Culler also spent 10 days in Kuwait during the oil well fires. “I’ve never been that miserable,” he said. “At noon it was like midnight.”
At a decontamination site, the soldiers went one way and their vehicles were taken in another. While the vehicles were being “deconed,” the soldiers had to strip down, their uniforms burned, and their bodies scrubbed virtually raw.
At one point, Culler asked the commanding lieutenant-colonel, “Sir, you deconed my truck, burned my uniform, scrubbed my body, but what about the stuff I breathed in?” “Oh, don’t worry about that,” the commander said. The only response Culler could muster was a veiled sarcastic, “Thank you, sir.”
At a base in Saudi Arabia, Culler also experienced gas attacks. Among others, the Iraqis used sarin nerve gas and mustard gas, the latter of which was used extensively in World War I and several conflicts after. In 1993 the United Nations Chemical Weapons Convention, which called for the complete destruction of all specified stockpiles of chemical weapons, was signed by 162 member countries. As of 2016, about 90 percent of the stockpiles have been destroyed, Iraq has yet to start destruction.
At that same base, Culler also endured SCUD missile attacks. The SCUD was developed by the Soviet Union during the Cold War and exported extensively to Second and Third World countries.
Culler also spent some life changing time in Panama. On one particular Saturday, his supervisor asked if he would help him with something. They loaded a pickup truck with dry goods and drove about three hours south of Panama City. Arriving at a remote compound, they stopped, unloaded the truck, drove about 10 yards away, and just waited. A man appeared with a white cloth covering his entire body. This was a leper colony of some 200 people.
“My supervisor had been doing this for years, and I joined him every Saturday for the four months I was there,” Culler said. “It was the coolest thing in the world, and I have always wondered what happened to them after we pulled out of Panama. That was a very humbling experience.”
Those experiences, and others, greatly affected Culler’s career choice after leaving the military. When he decided on firefighting and EMS, his interviewer, who later became his partner, asked him why he wanted to be an EMT, to which he answered, “My goal is to save more lives than I took.” He is gratified that he did, indeed, meet that goal.
All that, in fact, led to another concern Culler had. Because he worked on many Thanksgivings and Christmases in EMS work and had always been deployed over the holidays in the military, he understood the loneliness and disconnection that many face at those times.
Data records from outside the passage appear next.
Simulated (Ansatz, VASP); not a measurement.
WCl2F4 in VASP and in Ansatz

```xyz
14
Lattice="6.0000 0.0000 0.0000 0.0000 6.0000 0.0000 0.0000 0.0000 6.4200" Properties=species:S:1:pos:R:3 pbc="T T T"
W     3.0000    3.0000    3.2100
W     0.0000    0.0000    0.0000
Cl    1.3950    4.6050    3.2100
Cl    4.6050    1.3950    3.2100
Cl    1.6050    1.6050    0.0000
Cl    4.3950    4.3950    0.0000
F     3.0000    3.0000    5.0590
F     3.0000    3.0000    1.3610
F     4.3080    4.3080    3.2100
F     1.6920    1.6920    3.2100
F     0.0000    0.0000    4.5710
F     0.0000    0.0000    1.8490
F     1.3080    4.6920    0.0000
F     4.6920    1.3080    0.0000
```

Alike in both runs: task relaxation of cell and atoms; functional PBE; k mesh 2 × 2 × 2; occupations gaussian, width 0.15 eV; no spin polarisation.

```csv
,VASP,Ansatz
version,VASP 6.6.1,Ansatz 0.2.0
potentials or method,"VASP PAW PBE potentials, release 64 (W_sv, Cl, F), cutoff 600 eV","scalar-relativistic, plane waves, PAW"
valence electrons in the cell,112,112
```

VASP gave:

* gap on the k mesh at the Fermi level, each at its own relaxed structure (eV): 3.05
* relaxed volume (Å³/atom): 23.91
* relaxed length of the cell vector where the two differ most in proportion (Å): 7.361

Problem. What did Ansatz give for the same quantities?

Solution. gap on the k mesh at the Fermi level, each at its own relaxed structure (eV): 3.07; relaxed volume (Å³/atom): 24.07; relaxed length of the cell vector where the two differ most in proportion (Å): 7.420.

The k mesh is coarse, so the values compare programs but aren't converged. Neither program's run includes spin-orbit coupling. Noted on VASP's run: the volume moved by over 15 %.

So, as a result of his vision and efforts, along with support from many in our community, there will be a get together at the VFW/Lions Club building on Christmas Day for those who need it. It will open about 9:30 a.m. with cinnamon rolls to snack on. Entertainment will include card and board games and Christmas movies. The first main meal of turkey and all the “fixin’s” will be ready at 2 p.m. and another around 5 p.m. Food will also be delivered to the Sheriff’s Office for those on patrol and even the inmates.
Culler’s plan is to make this an annual event, and he hopes the idea will catch on in Rangely and other communities. Donations are appreciated, but no money will be charged.